Currently the VP of GBS at Zimmer Biomet, Rob is a business leader with 30+ years of experience in building shared services organizations. The runner-up of SSON Impact Awards has been a key leader in the development of 5 large Shared Services organizations.
CEO and Founder of HighRadius, a Fintech enterprise SaaS company which leverages AI-based Autonomous Systems to help companies automate Accounts Receivable and Treasury. Sashi’s leadership has secured the trust of 200+ Global 2000
companies.
Podcast Summary: Six Million Dollar Questions every GBS Leader wants to Know
Million Dollar Question #1:You spent a good bit of your career starting shared service and GBS organizations from the ground up. What is your opinion on outsourcing or captive centers?
Key Points
They both are robust methods for transforming your function.
Based on the stakeholders and personal histories, one might have an affinity towards one of the methods.
It boils down to depending on the nature of your processes.
For example, if a process is responsible for maintaining the secret formula for Coca-Cola, you would not want to outsource it. No matter how good they are, you would want to keep that in-house.
However, historically we have found a comfortable mix at around 60-40 split, where 60% is captive, and 40% is outsourced.
10 Questions you need to ask yourself before deciding what is the best fit for your process?

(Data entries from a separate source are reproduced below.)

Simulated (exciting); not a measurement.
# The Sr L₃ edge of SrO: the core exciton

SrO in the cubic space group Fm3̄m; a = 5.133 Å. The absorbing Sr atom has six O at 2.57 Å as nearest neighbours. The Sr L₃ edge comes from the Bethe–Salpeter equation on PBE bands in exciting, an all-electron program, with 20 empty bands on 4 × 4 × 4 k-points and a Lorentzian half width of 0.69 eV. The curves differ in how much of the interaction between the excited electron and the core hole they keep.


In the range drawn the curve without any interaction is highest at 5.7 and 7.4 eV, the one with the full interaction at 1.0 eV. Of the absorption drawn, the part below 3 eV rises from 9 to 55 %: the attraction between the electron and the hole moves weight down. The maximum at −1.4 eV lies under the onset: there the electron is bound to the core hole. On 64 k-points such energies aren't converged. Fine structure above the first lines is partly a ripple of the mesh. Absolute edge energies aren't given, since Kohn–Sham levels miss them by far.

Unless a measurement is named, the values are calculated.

These are divided into two dimensions: The ‘Who’ and the ‘Where’
We have a matrix that breaks out the options for placement into three ‘who’ options, which consists of the following decisions:
BPO or Captive Centers
Retaining with the business or the function
Processes that should and shouldn’t move into GBS
The second dimension is ‘where’ the process should be performed?
Offshore?
Onshore?
Middle-Ground?
These questions are all done on a Likert Scale.
It creates a nice scatterplot that takes an end-to-end process, breaks out all the activities, and shows who and where they can best be done to maximize the value.
This methodology easily takes care of 90-95% of the decision-making process.
Million Dollar Question #3:I know you co-founded Prometheus GBS where you worked with GBS organizations to implement large-scale technologies. What has been your experience in the area of RPA and AI in GBS?
Key Points
What is Prometheus? Prometheus GBS was a small company that I put together with a couple of other experts who have been doing GBS for 20-30 years, and advising some of our peers in the industry.
Rob’s introduction to RPA-
Was an early adopter back in the 90s when RPA started popping up in this space.
Made the same rookie mistakes like everyone and struggled for quite some time to figure out what was wrong.
We figured that there were two good cases for implementing RPA and sticking to those two cases would add greater value.
First Use Case- Very high volume and low complexity processes where minimal decision-making is involved, such as a straightforward transactional process.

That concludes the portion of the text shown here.